24 February, 2023 10:27:26
Did Delhi cancel 'Titumir' to delude the contribution of Muslims in India’s freedom struggle?

The 1940s were an epoch of transformation globally. At the beginning of World War II in September 1939, India was deeply embroiled in the struggle for independence. Till then, Calcutta was a thriving metropolis and, commercially, culturally, and politically, one of India’s two major urban centres. Despite the city’s commercial robustness, there was urban poverty, and large sections of Bengal’s peasantry were struggling under iniquitous conditions created by the zamindari system and the complicit British Raj that arched over that system. Then the Great Bengal Famine ravished the province. Although the peak of the famine was between 1943 and 1944, the aftershocks in the form of cholera and typhoid continued into 1945 and beyond. The death toll was close to three million. And in mid-1946 came the massive communal killings of Calcutta that presaged the violence of Partition in both Bengal and Punjab. Taking advantage of this catastrophe, a class of indigenous baniyas raised their ugly heads, intending to make quick money by unscrupulous means. However, this was also the time when a large number of socially and politically conscious artists and writers took a stand. Mass movements ensued that led to the formation of the anti-fascist Writers' and Artists' Association, the People's Theatre Movement.
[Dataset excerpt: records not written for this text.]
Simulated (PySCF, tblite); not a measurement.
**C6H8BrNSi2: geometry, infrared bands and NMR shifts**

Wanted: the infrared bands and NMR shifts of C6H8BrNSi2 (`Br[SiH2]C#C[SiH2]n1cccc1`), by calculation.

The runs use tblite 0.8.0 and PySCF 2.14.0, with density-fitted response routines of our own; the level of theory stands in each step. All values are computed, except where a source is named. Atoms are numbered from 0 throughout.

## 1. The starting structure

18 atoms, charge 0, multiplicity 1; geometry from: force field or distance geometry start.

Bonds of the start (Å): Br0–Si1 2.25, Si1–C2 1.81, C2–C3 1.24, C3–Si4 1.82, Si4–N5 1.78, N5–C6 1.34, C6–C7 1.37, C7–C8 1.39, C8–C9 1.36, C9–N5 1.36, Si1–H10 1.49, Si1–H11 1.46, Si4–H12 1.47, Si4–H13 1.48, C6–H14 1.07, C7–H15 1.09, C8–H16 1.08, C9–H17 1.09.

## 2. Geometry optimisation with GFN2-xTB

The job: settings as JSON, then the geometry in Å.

Tulsi Lahiri, Sombhu Mitra, Bijan Bhattacharya, and Ritwik Ghatak, educated urban middle-class intellectuals and artists, left the secure city life to observe and create theatre for the masses. "Chhenra Taar," ‘Nobanno’, 'Dukhir Iman' and ‘Jwala’ were written and staged. The primary goal of staging these plays was to raise public awareness about fascist exploitation. In this cultural movement, thespian Utpal Dutt made a significant contribution. These authors, dramatists, and performing artistes made their political stand very clear: they were against any despotic ruler and protested against fascism of any kind. Their protest movement not only drew the attention of colonial rulers, but it also shook the very foundations of the British Monarchy. Utpal Dutt wrote the play, 'Titumir' and depicted the inhuman repressive measures used by the British government to suppress Indians. The cultural mass movement that was initiated in the 1940s and 50s still exists. The movement has been kept alive by dedicated thespians like Joyraj Bhattacharya, who has set up Theatre Formation Parivartak Natya Goshthi.  

Joyraj Bhattacharya

We are discussing all this because recently, Bengali and Indian theatre witnessed a bizarre incident. Theatre director Joyraj Bhattacharya has recreated Utpal Dutta's play, 'Titumir' which has already been staged 23 times at different public auditoriums. Recently, the National School of Drama (NSD) Delhi, invited Jayaraj to stage 'Titumir' but later cancelled the show abruptly. The reason for this cancellation has been explained by NSD thus, the show had to be cancelled because Joyraj’s theatre group had not sent a video recording of the play for approval. Bhattacharya was stunned as he shared his views. He said, "It is utterly ridiculous and strange to invite formally and then ask for a video. NSD wanted to see the script of the play first, and I willingly sent it over to the authorities. But on January 18, the NSD authorities sent a letter stating the show was canceled due to the non-availability of video recording. We had already booked our tickets for Delhi since the show was scheduled for staging on February 22." Bhattacharya says, "UtpalDutt wrote this play against the British government, why is the Modi government being so hypersensitive about the drama?" He continues, "To participate in the Bharat Rang Mahotsav, applications have to be sent along with video records. Based on that recording and application, the selection committee nominates a play. Apart from this, the committee also chooses to send invitations to plays that they consider 'Outstanding Productions'. In the case of 'Titumir', the invitation came in that category. Shortly after we were invited, repeated calls were made to us with myriad questions about the play. The script of the play was sought, and we sent it. I was asked, "What is the play about? And I obviously replied, 'About Titumir."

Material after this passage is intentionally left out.